Office sought: Appellate Court 1st District (Cahill)

Age: 51

Family: Single

Occupation: Associate Judge of the Circuit Court of Cook County

Education: B. S. cum laude, Mathematics, DePaul University, 1981 J. D., The John Marshall Law School, 1985 course work partially completed for Master's Degree in Judicial Studies, National Judicial College

Civic involvement: Past President, North Town Community Council Past Member, Board of Managers, Chicago Bar Association Past Chairman, Election Law, Constitutional Law, and Local Government Law Committees, Chicago Bar Association Other examples are listed on my campaign web site,

Elected offices held: None

Have you ever been arrested for or convicted of a crime? If yes, please explain: No

Candidate's Key Issues

Key Issue 1

Modernization of the appellate court. Because the Illinois appellate court sits in panels of three judges, collaboration, discussion, and due consideration of the cases usually leads to the right result. The appellate court decision-making process benefits from informed deliberation which is often impossible to obtain in busy trial courts. I see the need, however, for many changes in the appellate court. First and foremost, the court needs to be more transparent. If one compares the information available on-line for the appellate court with that available for the local federal appellate court, the Seventh Circuit Court of Appeals, the contrast is striking. In the federal system, litigant?s briefs and docket entries are posted online, as are non-final orders such as those setting briefing schedules and disposing of emergency motions. In the Illinois appellate court, no information regarding case status is available until the court issues a final opinion. As a trial judge, I often want to know about the status of a pending appellate case that may affect similar ones pending before me. For instance, if I knew that the appellate court had already heard final arguments on a particular case and that a ruling on it would be forthcoming, I might withhold ruling on a similar case until I received guidance from the higher court. Similarly, the federal appellate court has a host of resources on-line regarding how to properly prepare an appellate brief and prepare a case for hearing by the court. The Illinois appellate court also needs to take steps to facilitate the filing of briefs electronically.

Key Issue 2

Quality of Jurisprudence. The appellate court that sits in Chicago is the intermediate court of last resort for virtually all civil cases arising in one of the nation's largest counties. As such, its decisions, whether precedential or not, must be of the highest quality. It is primarily important to reach the right result, but it is also crucial that the court's work product is persuasive, articulate, and cogent. In particular, to ensure consistency, the appellate court should give clear guidelines to the lower courts on how to handle oft-recurring legal issues.

Key Issue 3

Efficiency and Timeliness. While all appeals involve issues which are important to the particular litigants in the case, the need for prompt resolution is especially important in criminal cases where the defendant is incarcerated and where a legitimate question is raised regarding the fairness of the trial. Justices of the appellate court should monitor their own docket and keep current with cases that are ready for decision.

Questions & Answers

Do you favor the appointment of judges or do you prefer the election process? Please explain your answer.

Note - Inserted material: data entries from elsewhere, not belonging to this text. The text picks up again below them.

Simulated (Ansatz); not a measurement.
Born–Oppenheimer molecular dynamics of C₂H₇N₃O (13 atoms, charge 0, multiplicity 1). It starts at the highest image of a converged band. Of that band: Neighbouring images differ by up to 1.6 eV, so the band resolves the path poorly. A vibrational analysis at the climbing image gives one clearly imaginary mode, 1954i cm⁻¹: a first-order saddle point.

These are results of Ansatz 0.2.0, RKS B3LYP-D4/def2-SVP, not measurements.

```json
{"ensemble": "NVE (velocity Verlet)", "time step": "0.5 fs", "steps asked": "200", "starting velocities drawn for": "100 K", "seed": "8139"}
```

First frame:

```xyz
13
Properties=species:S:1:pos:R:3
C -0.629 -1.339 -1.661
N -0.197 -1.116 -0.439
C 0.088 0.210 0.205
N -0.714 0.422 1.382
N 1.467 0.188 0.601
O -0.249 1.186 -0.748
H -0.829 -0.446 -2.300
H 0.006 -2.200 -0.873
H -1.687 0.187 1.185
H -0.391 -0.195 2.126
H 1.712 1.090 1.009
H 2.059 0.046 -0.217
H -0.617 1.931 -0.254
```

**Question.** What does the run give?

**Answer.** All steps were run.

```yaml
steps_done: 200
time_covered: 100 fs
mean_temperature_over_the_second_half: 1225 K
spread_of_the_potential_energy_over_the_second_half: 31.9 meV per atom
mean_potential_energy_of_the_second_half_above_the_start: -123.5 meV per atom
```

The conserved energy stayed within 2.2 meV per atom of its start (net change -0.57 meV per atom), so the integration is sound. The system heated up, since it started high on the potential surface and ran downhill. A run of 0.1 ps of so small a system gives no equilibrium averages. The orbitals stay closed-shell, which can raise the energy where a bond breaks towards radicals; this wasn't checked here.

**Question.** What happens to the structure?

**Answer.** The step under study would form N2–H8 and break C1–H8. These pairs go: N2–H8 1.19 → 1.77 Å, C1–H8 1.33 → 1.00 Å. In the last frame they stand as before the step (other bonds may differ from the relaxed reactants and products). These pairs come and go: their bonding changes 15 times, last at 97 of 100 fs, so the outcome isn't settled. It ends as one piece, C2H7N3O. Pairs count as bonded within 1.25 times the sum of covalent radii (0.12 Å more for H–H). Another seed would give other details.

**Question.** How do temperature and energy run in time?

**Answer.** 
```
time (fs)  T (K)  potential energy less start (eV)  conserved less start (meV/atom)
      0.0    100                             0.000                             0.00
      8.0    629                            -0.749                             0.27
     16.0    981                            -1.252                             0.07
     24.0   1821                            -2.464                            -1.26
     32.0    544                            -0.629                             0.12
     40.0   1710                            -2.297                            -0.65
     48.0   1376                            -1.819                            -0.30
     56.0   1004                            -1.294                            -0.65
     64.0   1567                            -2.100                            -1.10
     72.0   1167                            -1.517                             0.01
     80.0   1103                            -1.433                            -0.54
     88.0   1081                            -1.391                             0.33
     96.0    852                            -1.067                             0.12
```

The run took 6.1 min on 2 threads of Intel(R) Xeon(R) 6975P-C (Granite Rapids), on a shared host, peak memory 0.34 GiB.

Illinois appellate court judges do not rule on how judges are selected. The Illinois constitution provides that most judges in Illinois are elected. Both elected and appointed systems leave open the possibility that unqualified persons can become judges. Because Cook County is so large and has over 400 judges, it is impossible for voters to become familiar with the records and qualifications of the judges on the ballot. This results in some unqualified candidates winning elections. In downstate areas, the opposite might be true because most persons know who the few local judges are. Appointed systems will necessarily adopt some sort of criteria to screen out the least-qualified candidates. As a sitting judge, I have been favorably impressed with the dedication, skill, and knowledge of my colleagues, whether they were elected or appointed.

What special qualifications or experiences make you the best person to serve as a judge?

I practiced for over twenty years, and handled dozens of cases in the state and federal appellate courts. My extensive appellate experience was unusual, because attorneys from private law firms seldom handle many appeals. I also represented many persons on a pro bono basis both at the trial and appellate levels.

What are your thoughts on mandatory sentencing? Do you believe judges should have greater leeway when it comes to sentencing defendants? Why or why not?

Mandatory sentencing has been around, in one form or another, for much longer than its current prominence in legal discussions would have one believe. For centuries, legislatures have established the punishments for particular crimes. In recent years, there has been a trend for legislatures to increase the minimum punishments for certain offenses, which limits judges? authority to use remediative procedures such as supervision, probation, and rehabilitation. Legislators enacted these laws, in part, because they perceived that judges trivialized certain crimes. Whether mandatory sentencing deters crime is a matter of debate. When a mandatory sentence is seen as disproportionate (even sometimes by prosecutors), there can be a tendency to charge an offender with additional charges to pressure him into pleading guilty to a lesser offense and avoid the peril of the mandatory sentence on the more serious offense. This practice does not necessarily help prevent crime, protect the innocent, or punish the offenders.

What are your thoughts on the use of drug courts, domestic violence courts, veterans courts, mental health courts and prostitution courts? Have they been effective?

These specialized courts work best in large urban counties where the caseload is sufficiently large to justify them. Counseling and intervention are important tools to assist persons suffering from mental health issues, drug addiction, and the like. Specialized courts staffed by judges familiar with those programs certainly promote the ultimate effectiveness of the legal system.

Do you support eliminating the ban on cameras and recording devices in Illinois courtrooms? Why or why not?

Yes, except with very narrow exceptions applicable to juvenile proceedings and similar situations.